I had hoped to get this post out last week, but the dissaggregation 2 post came out instead and here I am in the middle of week six trying to combine a post that addresses both evaluation and success… and then i realized… that kinda makes sense. The problem with creating an evaluation model for a PLE is that it will inevitably have a strong impact on the success of the PLE. If the PLE is essentially about emancipation (which Scott Leslie tells me everyone believes in the comments of the previous blog post) then the scaffolding applied to allow for evaluation seems like the other end of the counterbalance.
This post is as much a simple reflection on my own practice… I hope you find it useful.
Presenting The Challenge
In the passed several blog posts we’ve talked about how the PLE can contribute to people committing to learning in a different way. To learning as practice… as a side effect of the work that they do everyday. In a PLE modelled course all the work that you do can contribute to the overall work that you produce, it can interact with work that you’ve done before and, most importantly, it can connect with other people doing great work out there as well. Those connections between your work and the work of others is where the real magic, where the network in the uh… network… really starts to pay dividends.
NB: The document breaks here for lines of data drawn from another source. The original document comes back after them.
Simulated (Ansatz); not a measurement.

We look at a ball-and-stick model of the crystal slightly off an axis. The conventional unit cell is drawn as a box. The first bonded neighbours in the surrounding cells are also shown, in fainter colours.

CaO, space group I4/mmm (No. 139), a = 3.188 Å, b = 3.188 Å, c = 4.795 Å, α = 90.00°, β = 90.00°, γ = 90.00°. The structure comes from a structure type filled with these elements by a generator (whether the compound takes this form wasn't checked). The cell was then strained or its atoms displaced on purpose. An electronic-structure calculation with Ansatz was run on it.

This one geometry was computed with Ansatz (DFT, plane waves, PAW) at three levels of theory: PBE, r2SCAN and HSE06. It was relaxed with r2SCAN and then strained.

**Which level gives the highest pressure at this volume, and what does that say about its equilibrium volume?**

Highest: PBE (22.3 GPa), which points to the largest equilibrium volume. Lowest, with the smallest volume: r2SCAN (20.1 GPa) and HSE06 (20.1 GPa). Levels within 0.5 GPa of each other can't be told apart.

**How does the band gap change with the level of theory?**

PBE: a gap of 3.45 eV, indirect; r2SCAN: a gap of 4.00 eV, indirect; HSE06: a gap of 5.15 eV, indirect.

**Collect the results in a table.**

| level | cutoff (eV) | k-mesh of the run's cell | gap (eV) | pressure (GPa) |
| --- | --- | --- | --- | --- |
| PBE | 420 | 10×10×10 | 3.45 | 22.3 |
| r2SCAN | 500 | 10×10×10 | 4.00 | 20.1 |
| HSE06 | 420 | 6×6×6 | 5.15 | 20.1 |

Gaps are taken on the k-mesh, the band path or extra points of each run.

But wither the facilitator… It’s all fine for people to go out and do ‘real’ work on the internet, but how am I supposed to know that they’ve done it. Sure they can tag it… but what about comments? Sure they can repost in their blog… but that takes it out of its normal context. How do you evaluate work done in a PLE? How do you make sure that you are out there connecting and helping students make connections? How do you provide enough scaffolding to ensure that ‘nervous’ or ‘resistant’ students are coming along? How do I help provide comments? How do i find everything? I mean… in my Moodle course I just press on someone’s name and i find all their work.
Building the perfect system
So… off I went to try and build the perfect system. I started years ago using html, moved to moodle, elgg and drupal (all content management systems of one kind or another).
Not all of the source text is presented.